If your life has been blessed with the presence of big overgrown dog that has enough fur to cloth a small village, then you probably already know the frustration of shedding fur that appears in large clumps all over the house. This big tuft of fur is actually the result of an undercoat of hair that must be removed for your dog’s comfort and the health of his skin. The problem is: how do you get rid of it?
Begin by understanding that all dogs have an undercoat, but not all dogs have a massive undercoat that comes out in clumps and the size of small kittens. This wooly mass is really a fine downy layer of fur that is designed to protect the dog’s skin and to provide insulation. If you have a cold weather dog, you know what I’m talking about. Friends and neighbors with shorthaired varieties with thin undercoats are well meaning when they offer advice, but really, they have no idea what you are contending with.

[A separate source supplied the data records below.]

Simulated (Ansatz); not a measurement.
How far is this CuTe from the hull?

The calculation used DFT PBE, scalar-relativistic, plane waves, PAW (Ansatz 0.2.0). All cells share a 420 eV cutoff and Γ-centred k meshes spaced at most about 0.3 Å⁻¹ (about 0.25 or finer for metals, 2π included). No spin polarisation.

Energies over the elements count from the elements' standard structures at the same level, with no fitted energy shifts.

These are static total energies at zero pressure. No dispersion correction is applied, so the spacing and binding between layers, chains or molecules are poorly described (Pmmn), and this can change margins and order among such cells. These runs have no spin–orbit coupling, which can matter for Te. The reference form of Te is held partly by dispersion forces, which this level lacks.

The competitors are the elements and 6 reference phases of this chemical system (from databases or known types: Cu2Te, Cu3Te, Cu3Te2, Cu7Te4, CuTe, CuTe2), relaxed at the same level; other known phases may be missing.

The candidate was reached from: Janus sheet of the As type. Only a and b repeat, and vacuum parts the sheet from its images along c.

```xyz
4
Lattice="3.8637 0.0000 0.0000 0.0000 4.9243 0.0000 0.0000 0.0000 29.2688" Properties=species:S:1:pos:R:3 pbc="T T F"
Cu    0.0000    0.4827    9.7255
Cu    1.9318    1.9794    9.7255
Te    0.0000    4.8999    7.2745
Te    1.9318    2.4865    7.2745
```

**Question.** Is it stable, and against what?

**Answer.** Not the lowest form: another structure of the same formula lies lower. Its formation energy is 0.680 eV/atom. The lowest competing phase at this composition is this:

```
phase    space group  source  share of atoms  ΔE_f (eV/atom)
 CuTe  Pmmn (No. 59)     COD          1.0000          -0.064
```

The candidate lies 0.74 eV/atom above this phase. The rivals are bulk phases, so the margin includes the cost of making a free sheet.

Brushing with an ordinary dog brush will not remove the undercoat. It may make his outer coat look soft and shiny, but it won’t get to the heart of the problem. To remove the undercoat, you will need to be a bit more aggressive.
Purchase a good solid undercoat rake. Expect to pay upwards of $15 for this grooming tool. Resist the temptation to purchase a cheap imitation, the higher the quality of this brush the better the results will be. One with a double row of teeth works best. These are designed to reach into the thick undercoat and gently pull it loose while leaving the outer coat untouched.
Look for a rake that has a comfortable handle and a good grip. These rakes have angled handle grips to allow you to easily rake the old fur from your pet without harming his delicate skin. In fact, your dog will probably enjoy the process.
Use the rake like you would an ordinary brush. Be sure to apply even pressure to reach the undercoat. The teeth should grab the wooly undercoat without scratching the skin. Rake with a smooth even stroke. For tough to remove areas, simply repeat the process as many times as needed. Avoid trying to apply more pressure or attempting to remove all the hair at once. Although the first brushing will remove a great deal of hair, expect to repeat the process over several days to remove all the dead undercoat hairs.
Once you have cleared your pet’s fur and you no longer discover balls of fluff adrift on the living room carpet each morning, you no longer need to use the rake on a daily basis. Depending on your dog’s coat and shedding schedule, a quick brush once a week with the rake should keep the undercoat under control.
Groom your dog daily with a soft brush designed for keeping the outer coat shiny and healthy. Most breeds will shed the undercoat at regular intervals once or twice a year. Be sure you have the undercoat rake ready to attack the shedding undercoat before your life is overtaken by huge balls of fur that appear in the night.